On 08.09.2018 11:17, Stefan Fuhrmann wrote:
> These are the guiding principles for the 1.10 authz design:
>
> (1) ACLs are only evaluated on a per-user bases; ACLs that
> don't mention this user (or any of their groups) are ignored.
> Rationale: We don't want to explicitly repeat inherited access
> specs that don't change for the respective path / section.
This is not entirely true, as seen in the fix for SVN-4793. If a user is
"not mentioned" in an inverted selector, those rights do propagate to
the global level. For example:
[groups]
readers = foo, bar
[/]
~@readers = rw
@readers = r
In this case 'user' has read-write access to '[/]' even though she's not
mentioned anywhere in the authz file or the specific ACL for '[/]'.

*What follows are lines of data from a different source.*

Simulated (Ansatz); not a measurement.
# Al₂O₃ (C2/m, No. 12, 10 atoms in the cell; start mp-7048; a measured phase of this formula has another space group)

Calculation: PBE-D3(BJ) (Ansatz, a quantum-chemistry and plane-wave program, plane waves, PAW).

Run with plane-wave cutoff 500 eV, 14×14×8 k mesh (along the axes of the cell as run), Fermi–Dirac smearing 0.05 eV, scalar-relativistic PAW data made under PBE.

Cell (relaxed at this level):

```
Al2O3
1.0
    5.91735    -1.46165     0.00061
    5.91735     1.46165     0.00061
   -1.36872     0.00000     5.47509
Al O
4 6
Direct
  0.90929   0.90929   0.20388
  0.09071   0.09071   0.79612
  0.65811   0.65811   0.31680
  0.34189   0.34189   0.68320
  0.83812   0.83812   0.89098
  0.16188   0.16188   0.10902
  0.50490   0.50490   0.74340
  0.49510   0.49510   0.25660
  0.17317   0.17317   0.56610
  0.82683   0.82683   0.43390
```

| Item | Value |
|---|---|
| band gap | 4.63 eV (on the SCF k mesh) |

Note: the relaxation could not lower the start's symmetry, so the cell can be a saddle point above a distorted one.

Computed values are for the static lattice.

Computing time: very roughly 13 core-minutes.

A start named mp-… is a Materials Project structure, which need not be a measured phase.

>> In 1.9 any repeat acl lines that were the exact same match, such as:
>>
>> [/some/path]
>> user = rw
>> user = r
>>
>> resulted in the last line overriding all the other lines, so user=r in
>> the example above. In 1.10 the lines combine, so user=rw in the example
>> above. Is this a bug in 1.10, or a bug in 1.9 that is fixed in 1.10, or
>> an acceptable behaviour change?
> Ouch. That is a bad one and an oversight in the design - I think.
>
> According to (3), 1.9 behaves correctly. I guess we consider it
> an unordered collection in 1.10 and then a union is the only thing
> that approximates intent when a user is a member of different
> groups with different access rights. Strict ordering becomes
> very useful when assigning rights to groups:
>
> [/some/path]
> @Users = rw
> @BadUsers = r
We already have strict ordering within an ACL (authz_acl_t in
libsvn_repos/authz.h):
/* All other user- or group-specific access rights.
Aliases are replaced with their definitions, rules for the same
user or group are merged. */
apr_array_header_t *user_access;
The "merge" semantics was intentional; if we decide it's a bug (and I
think it is), it's fairly easy to change. I would lean in the direction
of making repeating the same access entry selection a hard error at
parsing time. This requires changes to the merge semantics implemented
in add_access_entry() and merge_alias_ace() in
libsvn_repos/authz_parse.c. The nice part is that it would catch errors
like this:
[aliases]
afoo = foo
abar = bar
[/]
&afoo = rw
foo = r
~&abar = rw
~bar = r
With the current implementation we translate the ACL to:
[/]
foo = rw
foo = r
~bar = rw
~bar = r
and even with strict ordering I'd say this is a bug and not intentional.
> I guess the fix in 1.10 is simple but will change 1.10 behavior.
> My proposal here:
>
> * apply replacement semantics here as in 1.9
> * error out / warn on repeated lines with the same user or group
> (this is hardly ever intentional)
^^^ this
> * provide a script / tool that takes 1.10 authz and checks for
> changed behavior ("r" after "rw" rules etc.)
>
> The last one is a bit of work but would be really handy.
The remaining ambiguity that I would prefer _not_ to resolve at parsing
time is this:
[groups]
@readers = foo, bar, user
@writers = baz, quz, user
[/]
@writers = rw
@readers = r
With strict ordering and replacement semantics 'user' would get
read-only rights. But that doesn't seem right; surely if someone is a
member of both 'readers' and 'writers' groups, they should get merged
access rights of both?
Note that the current behaviour is to merge.